Nothing Lasts Forever

UA astronomer Chris Impey ponders the end of the universe in an entertaining, fascinating way

Astronomers used to think that at some point down the road, our expanding universe would possibly grind to a halt due to gravity's possessive ways, and undergo a colossal cave-in, crushing all matter like a cosmic trash compactor.

These days, there aren't quite as many proponents of the Big Crunch hypothesis, because it appears the universe does not have enough matter to trigger such a collapse.

However, in How It Ends: From You to the Universe, UA astronomy professor Chris Impey tells us that while the universe may dodge gravity's bullet, its eons are definitely numbered. Dark energy, he says, may be the force that will eventually do it in.

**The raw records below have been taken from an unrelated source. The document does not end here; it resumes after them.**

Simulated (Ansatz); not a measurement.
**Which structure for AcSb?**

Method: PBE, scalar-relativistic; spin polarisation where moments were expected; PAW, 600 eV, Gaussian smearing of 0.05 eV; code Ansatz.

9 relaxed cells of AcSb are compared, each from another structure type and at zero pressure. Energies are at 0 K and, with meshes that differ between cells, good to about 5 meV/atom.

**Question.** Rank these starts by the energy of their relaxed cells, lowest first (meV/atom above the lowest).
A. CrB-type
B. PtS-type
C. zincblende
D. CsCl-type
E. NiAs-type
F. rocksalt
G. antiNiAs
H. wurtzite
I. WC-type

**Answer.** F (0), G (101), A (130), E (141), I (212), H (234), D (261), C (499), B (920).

According to Impey, dark energy, while still largely theoretical, appears to be an elemental component of space that began flexing its muscles about 5 billion years ago. Scientists believe dark energy makes up about three-quarters of the universe and behaves like anti-gravity, speeding up the universe's expansion. It also seems to increase in volume and might as space expands—and in roughly 20 billion years, it may gather enough power to completely decimate the universe, shredding matter and ripping apart everything from galaxies to atoms.

Impey writes that we don't have enough information to know for sure what kind of eschatological mischief dark energy will get into. It's just as likely, he says, that Armageddon will be a much-less rambunctious affair—thanks to good old-fashioned entropy.

"In a time," Impey writes, "that's as long compared to a trillion years as a trillion years is to a billion billionth of a second ... protons have decayed, stars have dissipated, and black holes have evaporated ... (and) our patch of the accelerating universe has disintegrated under cover of darkness into a uniform soup of particles and photons."

These bleak scenarios conclude a book of endings that bear witness to the existential fact that nothing lasts forever. Of course, that doesn't sound like very cheerful reading, but for a book so steeped in death and cosmic annihilation, How It Ends is remarkably upbeat, and imbued with wit, wisdom and a palpable sense of awe over our universe.

Impey writes that rather than being just a reservoir of facts, science is actually an extended web of stories that helps us bring organization and coherence to our existence. All stories, he notes, require endings, even if, as is the case with certain scientific narratives, some of them are speculative.

"Scientists," he writes, "steer toward the boundary between what they know and what they don't know because that's where the excitement is."

There's certainly an ample supply of exciting and delightfully eclectic stories in this volume. (It's doubtful that you'll ever again encounter a book that discusses both the multiverse—string theory's hypothetical, poly-dimensional universe—and Cheeta, or a chimp purported to be Cheeta, Johnny Weismuller's simian co-star, who now lives in Palm Springs, painting and watching movies.) In fact, this book is so densely packed with data that readers may feel as if they've perused several texts.

I came away with my brain absolutely fizzing over such diverse and fascinating topics as Milkomeda, a teeming mosh pit of stars assembled from the projected merger of the Andromeda galaxy and the Milky Way; Gaia, James Lovelock's living-earth hypothesis; the shadow biosphere, a theory which suggests that Earth may be inhabited by life forms so far removed from our present definitions of life as to be unrecognizable; and terraforming, the extraordinarily complex operation of turning a dead planet such as Mars into a habitable human refuge.

Of course, terraforming and other plans to colonize the cosmos are motivated not only by mankind's curiosity and sense of adventure, but also by its implacable survival instinct. Impey investigates some of the more earthbound manifestations of this impulse, including cryonics, the slightly creepy process of freezing the dead in hopes that science can someday resurrect them, and transhumanism, a movement advocating using technology to turn people into quasi-machines, "as if you'd been merged with your fantasy sports car."

Impey writes that consciousness is both a curse and a blessing. The always-lurking awareness of our inevitable demise is, for many of us, an unending source of dismay. However, from Impey's point of view, curtain calls pale in significance when compared to our remarkable road trip through life.

"In this universe full of magical moments," he says, "it doesn't matter what happens in the end."